Review: Ondine is an Exquisite Irish Fairy Tale From the Sea
by Jeremy Kirk
June 4, 2010
Once upon a time, there was a fisherman, and he caught a woman in his nets, and it was a good day.
And, so, begins Ondine, Neil Jordan's lyrical and beautiful fairy tale-esque story about such a fisherman, played here by Colin Farrell, and the turn of events that changes his life and that of his family forever. Deeply enchanting yet oddly grounded, the film tells a story of love, the power of belief in something, whatever that may be, and the shattering that can take place when that faith is taken away from you.
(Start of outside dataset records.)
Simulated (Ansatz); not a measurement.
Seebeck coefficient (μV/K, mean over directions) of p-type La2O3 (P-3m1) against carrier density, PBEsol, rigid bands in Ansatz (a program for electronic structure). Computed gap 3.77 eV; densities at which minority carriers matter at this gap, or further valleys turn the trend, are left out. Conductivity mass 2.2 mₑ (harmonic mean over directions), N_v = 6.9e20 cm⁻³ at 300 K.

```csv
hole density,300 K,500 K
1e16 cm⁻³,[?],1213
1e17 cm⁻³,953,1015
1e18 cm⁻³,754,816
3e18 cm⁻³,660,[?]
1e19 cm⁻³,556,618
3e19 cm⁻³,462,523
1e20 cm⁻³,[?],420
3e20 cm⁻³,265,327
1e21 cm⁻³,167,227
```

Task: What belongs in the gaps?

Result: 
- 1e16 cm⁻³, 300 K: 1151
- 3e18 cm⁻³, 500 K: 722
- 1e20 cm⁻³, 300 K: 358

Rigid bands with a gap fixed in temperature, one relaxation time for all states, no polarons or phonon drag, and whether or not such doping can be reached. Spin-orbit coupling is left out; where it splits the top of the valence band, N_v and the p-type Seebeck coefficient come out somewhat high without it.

It begins early. Before even a word of dialogue is spoken, the Irish fisherman at the heart of the story (his name is Syracuse, but everyone in the small, fishing community where he lives calls him Circus for his clown-ish behavior) finds the unconscious Ondine, played by Alicja Bachleda, in his fishing net. He brings her on board, she awakens, and the two instantly have a connection. Ondine is frightful of the world. She forces Syracuse not to tell anyone about her, but it isn't long before his daughter, Annie, played by Alison Barry, discovers the mysterious, new girl in his life. Annie believes Ondine to be a Selkie, a mythological, sea creature who can shed her seal-like coat and live with the humans for seven years. As her relationship with Syracuse and Annie builds, though, the past she had left in the sea begins to force its way back into her life.
Jordan has always been a director who moves his films at an even, determined pace, never forcing the action or worrying whether or not his audience is becoming too staled. His screenplay builds the characters within the film immensely, giving us a grand sense of who these people are. Syracuse is a recovering alcoholic. His divorced wife, who Annie lives with, continues her own alcoholism. Syracuse often visits a local, Catholic priest, played by Stephen Rea, to give his "confession", which is more of a glorified, A.A. visit, since there is no chapter of A.A. in the town where they live. Annie herself is dying of kidney failure, she is forced to travel long distances in a wheel-chair, and she, like Syracuse, is looking for something more in her life, something Ondine's presence brings to her.
Everyone's performance, from the incredibly cool yet wholly engaging Farrell to the sweet yet dominating performance from Barry, is top-notch. Bachleda, though, is the star of the film. She carries the tone of it, and there is an absorbing tonal shift her performance seems to have with the rest of the film, almost as if it is her role driving how the film feels. A lot of this is Jordan and cinematographer Christopher Doyle working their own brand of magic, though.
Jordan's usage of pace in Ondine is no exception from his previous films, but the film's fairy tale sense and the exquisite gray-green Doyle brings to the tone both play a part in enrapturing your attention. This is, truly, a fairy tale story, but make no bones about it, it is an Irish fairy tale, one that doesn't always turn out quite the way you might expect. It constantly questions the audience as to what they believe is going on. Is Ondine truly a magical creature who can provide masses of fish and lobster to Syracuse simply by singing a song to the sea? The film rides the edge of ambiguity for a long stretch. The reality of who Ondine is and what her past is about hides itself from us and from Syracuse and Annie until there is no other choice but to reveal itself.
There is a dark force tracking Ondine throughout the film. Jordan constantly reminds us of this by periodically cutting back to Emil Hostina as Vladic as the man seeking her out. When we are first introduced to him, he is eating food off of a switchblade knife, so we know he must be evil. The only setbacks Ondine has lie in Hostina's presence. While the reality of what is going on is not fully established until late in the story, it is still fairly predictable where it is all heading. The less cynical of us hope for one thing, almost pray for it, but Jordan isn't interested in that. A little more ambiguity throughout the third act and the leaving of belief on the table would have done the film wonders.
Nonetheless, Ondine still succeeds in moving you, bubbling up your own sense of faith in something to the surface. Even if that faith is not requited, we are still left with a ravishing work of fiction. The more hopeful of us can even spin the outcome any way we want, a by-product of the ambiguity Jordan builds throughout the first half of the film. And, in the end, isn't that what all great fairy tales are about, the things we take away from the table? With Ondine, the fairy tale at hand may be told and over, but the meanings continue to flow from the sea, always waiting for the next one of us to catch them in our own nets.